Sarah and four daughters - circa 1895 |
Here’s an
interesting if rather sad story about a lady called Sarah Ellen Bancroft born
in Keighley, Yorkshire in 1860.
Sarah was
the daughter of John and Margaret [ne:Walbank] Bancroft and was baptised at
Keighley Primitive Methodist Chapel on 9th May 1863.
Her father John, earned a living in the various heavy engineering businesses in the town as an iron turner in a foundry and later as a mechanic and he and Margaret had four children in their short marriage, before Margaret died in 1862, age 24 years, of consumption [TB] after only four years of marriage, leaving Sarah without a mother at only two years of age.
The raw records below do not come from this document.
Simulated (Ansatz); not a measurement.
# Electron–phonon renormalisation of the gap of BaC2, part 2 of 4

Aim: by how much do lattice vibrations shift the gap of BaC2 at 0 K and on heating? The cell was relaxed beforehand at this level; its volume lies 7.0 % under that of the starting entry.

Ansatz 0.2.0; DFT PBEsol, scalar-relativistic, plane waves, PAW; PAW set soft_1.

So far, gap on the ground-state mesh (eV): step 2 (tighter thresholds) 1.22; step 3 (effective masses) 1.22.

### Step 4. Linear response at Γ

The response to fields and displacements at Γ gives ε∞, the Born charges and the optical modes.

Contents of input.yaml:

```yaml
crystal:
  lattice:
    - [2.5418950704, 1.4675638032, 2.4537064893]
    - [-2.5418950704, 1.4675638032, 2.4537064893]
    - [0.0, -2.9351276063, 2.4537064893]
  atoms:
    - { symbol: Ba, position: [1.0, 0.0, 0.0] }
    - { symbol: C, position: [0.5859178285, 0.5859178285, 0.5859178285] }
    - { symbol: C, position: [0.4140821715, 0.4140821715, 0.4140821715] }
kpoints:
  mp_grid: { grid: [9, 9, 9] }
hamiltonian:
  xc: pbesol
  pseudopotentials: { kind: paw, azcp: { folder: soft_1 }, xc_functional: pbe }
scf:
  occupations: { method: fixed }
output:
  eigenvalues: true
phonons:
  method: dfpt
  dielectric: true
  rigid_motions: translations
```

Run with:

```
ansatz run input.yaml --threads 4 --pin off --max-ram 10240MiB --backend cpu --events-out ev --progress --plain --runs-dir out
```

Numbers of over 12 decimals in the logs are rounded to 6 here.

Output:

Sarah's baptism at Keighley Primitive Chapel, Keighley |
Her father John, earned a living in the various heavy engineering businesses in the town as an iron turner in a foundry and later as a mechanic and he and Margaret had four children in their short marriage, before Margaret died in 1862, age 24 years, of consumption [TB] after only four years of marriage, leaving Sarah without a mother at only two years of age.
Margaret Walbank |
John Bancroft |
Margaret's burial card |
Her
father, John, married again, fairly shortly and had a further five children with his
second wife Sarah Burwell and died in April 1907.
Sarah
when she grew older moved to nearby Bradford to work in one of the many mills
in the town as a weaver, where she met her future husband Fred Priestley a Loom
Fixer. They were married on 5th July 1885 at St Peter’s Church,
Bradford, now known as Bradford Cathedral.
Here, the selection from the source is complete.